I have a large matrix and I want to output all the indices where the elements in the matrix are less than 0. I have this MWE in numba:
import numba as nb
import numpy as np
A = np.random.random(size = (1000, 1000)) - 0.1
@nb.njit(cache=True)
def numba_only(arr):
rows = np.empty(arr.shape[0]*arr.shape[1])
cols = np.empty(arr.shape[0]*arr.shape[1])
idx = 0
for i in range(arr.shape[0]):
for j in range(A.shape[1]):
if arr[i, j] < 0:
rows[idx] = i
cols[idx] = j
idx += 1
return rows[:idx], cols[:idx]
Timing I get:
%timeit numba_only(A)
2.29 ms ± 114 µs per loop (mean ± std. dev. of 7 runs, 100 loops each)

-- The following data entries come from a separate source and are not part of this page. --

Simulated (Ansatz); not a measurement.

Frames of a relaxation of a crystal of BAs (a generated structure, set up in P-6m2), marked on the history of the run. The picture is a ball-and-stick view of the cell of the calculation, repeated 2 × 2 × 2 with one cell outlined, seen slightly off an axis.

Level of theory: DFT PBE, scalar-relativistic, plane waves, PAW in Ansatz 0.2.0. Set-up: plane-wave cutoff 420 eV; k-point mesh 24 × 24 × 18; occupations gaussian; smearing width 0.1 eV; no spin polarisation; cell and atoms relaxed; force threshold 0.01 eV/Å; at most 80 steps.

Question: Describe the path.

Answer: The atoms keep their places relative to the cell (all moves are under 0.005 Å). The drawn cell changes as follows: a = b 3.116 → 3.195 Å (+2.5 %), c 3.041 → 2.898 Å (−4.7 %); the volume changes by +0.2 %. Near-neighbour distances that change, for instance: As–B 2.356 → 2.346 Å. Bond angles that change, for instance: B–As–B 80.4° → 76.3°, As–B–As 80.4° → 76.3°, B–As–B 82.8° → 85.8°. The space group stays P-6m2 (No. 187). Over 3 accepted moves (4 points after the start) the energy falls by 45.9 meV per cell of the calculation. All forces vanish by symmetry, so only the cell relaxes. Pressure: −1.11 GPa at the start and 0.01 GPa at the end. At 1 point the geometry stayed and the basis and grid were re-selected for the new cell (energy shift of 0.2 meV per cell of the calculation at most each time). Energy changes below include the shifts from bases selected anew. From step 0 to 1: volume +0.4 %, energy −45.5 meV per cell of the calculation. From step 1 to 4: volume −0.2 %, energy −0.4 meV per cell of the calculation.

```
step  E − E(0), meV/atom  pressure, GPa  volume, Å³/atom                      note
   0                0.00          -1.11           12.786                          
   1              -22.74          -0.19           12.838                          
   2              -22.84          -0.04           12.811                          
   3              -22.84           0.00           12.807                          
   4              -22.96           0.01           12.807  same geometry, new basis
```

This is a little faster than np.where(A<0)
which gives:
%timeit numpy_only(A)
3.56 ms ± 59.1 µs per loop (mean ± std. dev. of 7 runs, 100 loops each)
Can the numba code be sped up by parallelization somehow? I realise it might be memory bound but I think that modern hardware should allow some level of parallel access to memory.
I am not sure how to use nb.prange to achieve this due to the index idx in the loop.